Dropbox, whose cloud storage and file-sharing application has been adopted by millions of consumers, will add single sign-on (SSO), its latest feature for businesses as it seeks to penetrate the workplace market.
The company announced yesterday that its product will let IT departments tie it to their identity authentication systems. That way, IT departments will be able to include Dropbox in the set of applications that end users log on to automatically when they sign in once with their main credentials.
Dropbox expects to add the feature next month. The company is working with a variety of identity vendors including Ping Identity, Okta, OneLogin, Centrify, and Symplified, and it's using the Security Assertion Markup Language (SAML) standard for its implementation.
"For users, SSO means ease - one fewer password to remember and one fewer step to get to your work. Once logged in to your system, there's no need to sign in to Dropbox separately," said Dropbox official Anand Subramani.
"For IT admins, SSO means additional security and administrative management. Single sign-on gives you complete ownership of the authentication process and works with your company's existing password policies. It also easily ties into the existing Dropbox provisioning and de-provisioning API to provide further Active Directory integration," he said.
Forrester Research analyst Rob Koplowitz said the move represents a significant step for Dropbox as it aims to increase its use among businesses, especially large ones.
"This is pretty big news. Single sign on is a core enterprise requirement and Dropbox providing it signals that they are taking the enterprise seriously," he said. "With the number of users they have, that could represent a big market disruption."
Previously, Dropbox revamped its IT administration console and added support for Microsoft's Active Directory.

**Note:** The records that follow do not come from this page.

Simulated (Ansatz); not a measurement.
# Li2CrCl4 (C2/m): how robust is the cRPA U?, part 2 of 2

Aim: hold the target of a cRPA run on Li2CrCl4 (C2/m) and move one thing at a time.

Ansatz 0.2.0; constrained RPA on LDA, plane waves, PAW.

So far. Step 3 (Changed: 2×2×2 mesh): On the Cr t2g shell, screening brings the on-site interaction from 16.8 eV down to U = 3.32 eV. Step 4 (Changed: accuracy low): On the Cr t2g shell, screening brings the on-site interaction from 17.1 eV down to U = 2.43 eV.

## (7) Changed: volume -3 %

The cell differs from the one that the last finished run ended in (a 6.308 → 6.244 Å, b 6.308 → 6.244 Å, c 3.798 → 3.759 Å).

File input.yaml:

According to Dropbox, its application is used in 95% of the Fortune 500 companies, and in 2 million businesses overall, which save more than 600 million files in Dropbox every week.
As it makes a push to the enterprise market, Dropbox will run head on into Box, another cloud storage and file sharing vendor that has been courting large companies for several years, as well as other vendors like Accellion, EMC's Syncplicity, YouSendIt and Citrix's Sharefile.